UK life insurers are increasingly considering value of in-force (VIF) business securitisation as part of their capital, financing and risk management toolkit. As the market for these transactions develops, simpler structures, together with a more sophisticated investor base, are improving the efficiency of the execution process while at the same time incorporating features, such as the ability to add new business, which maximise the benefits for issuers.

Transactions to date have been executed primarily to create Core Tier 1 (equity-like) capital at a cost below that of equity. If correctly structured, VIF securitisations can also provide unencumbered cash that does not contribute to the financial leverage ratios used by rating agencies. The cash and capital raised can be used for a wide range of business uses, for example, reinvestment in higher margin business, used to finance new business, or returned to shareholders. The basics of the transactions are very simple — investors provide cash to the insurer, which is repaid out of future surpluses as they emerge on specified blocks of business, or the entire business. If surplus does not emerge, investors do not receive interest payments, and principal is not repaid. The size of the loan is determined by stressing the future cash flows — for example, an increase in lapse rates and mortality rates — to the targeted risk level. The greater the stress, the greater the security to investors and the lower the price, but the smaller the amount of financing raised and risk transferred from the insurer.
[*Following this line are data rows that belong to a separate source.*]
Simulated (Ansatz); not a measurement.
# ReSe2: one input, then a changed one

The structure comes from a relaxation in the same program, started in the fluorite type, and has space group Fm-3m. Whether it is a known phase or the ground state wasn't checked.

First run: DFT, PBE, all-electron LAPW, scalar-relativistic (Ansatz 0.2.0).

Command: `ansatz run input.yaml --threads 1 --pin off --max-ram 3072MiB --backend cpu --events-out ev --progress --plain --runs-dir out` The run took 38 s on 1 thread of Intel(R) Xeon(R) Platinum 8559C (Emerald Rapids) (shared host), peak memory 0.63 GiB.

VIF securitisations are particularly useful in managing capital for insurers, where the regulatory capital requirements exceed the management’s view of the economic capital requirements. There are compelling economic arguments as to why an insurer should fund any excess of the regulatory capital above the economic requirements with non-equity capital, namely to maximise the return on equity and minimise the cost of capital. This type of capital management has been widely used by banks to optimise their capital positions. Transactions can be tranched comprising varying degrees of risk. On an economic capital basis, this can provide significant benefits, but the costs increase.

Market developments
Early transactions, such as Gracechurch Life Finance, used relatively complex structures (see Figure 1). This structural complexity, together with the associated costs of onerous due diligence required by the regulator, monolines, rating agencies and investors, are key reasons why the market for VIF securitisation has not grown at the rate predicted following the inaugural NPI Mutual VIF securitisation in 1998. However, as key parties have become more comfortable with the regulatory and legal frameworks and the risk proposition, the costs of a transaction to an insurer both in terms of expenditure and resources have fallen.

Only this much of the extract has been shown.